Scientists have unearthed a trove of about 600 obsidian hand-axes made more than 1.2 million years ago in Ethiopia by an unknown group of hominins, the family that includes modern humans and many extinct relatives.
Obsidian is an igneous rock with a glassy form that is produced during the rapid cooling of volcanic lava. Due to the hard, brittle, and amorphous nature of the glass, it fractures with sharp edges, making it a reliable material for producing cutting and piercing tools.
Over the millennia, many human societies have relied on obsidian for both aesthetic and functional items. Prior study has suggested that “knapping workshops” appeared in Europe sometime between 774,000 and 129,000 years ago, during the Middle Pleistocene.
However, according to the study’s authors, it is the only Early Pleistocene handaxe factory ever discovered. The finding pushes the timeline of obsidian tool usage back by an astounding 500,000 years, revealing that the hominins who lived in this part of Ethiopia, known as Melka Kunture, had to be extremely skilled crafters in order to work with this capricious material.
The group describes where the handaxes were discovered, their condition, and their age in a paper published in the journal Nature Ecology & Evolution.
“Following the deposition of an accumulation of obsidian cobbles by a meandering river, hominins began to exploit these in new ways, producing large tools with sharp cutting edges,” write the researchers.
“We argue that…hominins were doing much more than simply reacting to environmental changes; they were taking advantage of new opportunities, and developing new techniques and new skills according to them,” the team added.
The researchers repeatedly marvel at the axes’ “morphological standardization,” and while they don’t know which species of human crafted them, they claim whoever created them diligently applied “secondary retouches” and was “focused on the final regularization of the artifacts.”

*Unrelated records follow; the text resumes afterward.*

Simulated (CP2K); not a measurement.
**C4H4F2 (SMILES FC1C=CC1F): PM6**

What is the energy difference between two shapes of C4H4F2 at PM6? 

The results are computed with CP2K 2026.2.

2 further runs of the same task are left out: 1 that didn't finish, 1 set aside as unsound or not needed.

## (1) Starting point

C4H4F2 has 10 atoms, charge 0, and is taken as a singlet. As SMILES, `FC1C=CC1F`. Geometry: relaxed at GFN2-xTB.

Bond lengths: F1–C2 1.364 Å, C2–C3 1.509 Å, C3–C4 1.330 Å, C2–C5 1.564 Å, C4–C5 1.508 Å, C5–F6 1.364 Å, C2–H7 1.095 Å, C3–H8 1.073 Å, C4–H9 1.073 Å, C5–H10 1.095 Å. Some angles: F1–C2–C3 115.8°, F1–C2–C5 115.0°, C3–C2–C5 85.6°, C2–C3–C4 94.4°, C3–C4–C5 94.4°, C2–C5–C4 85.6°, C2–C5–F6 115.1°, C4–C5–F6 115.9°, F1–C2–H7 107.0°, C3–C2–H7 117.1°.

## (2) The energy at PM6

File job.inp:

Such abilities mark a surprisingly massive cognitive leap for such an ancient group of humans. The adaptation of existing flint knapping techniques to manufacture more challenging obsidian tools, according to the authors, is an example of “convergent thinking,” which is associated with creative problem-solving.
The researchers praise the old axe makers for “creatively solved through convergent thinking technological problems such as effectively detaching and shaping large flakes of the unusually brittle and cutting volcanic glass.”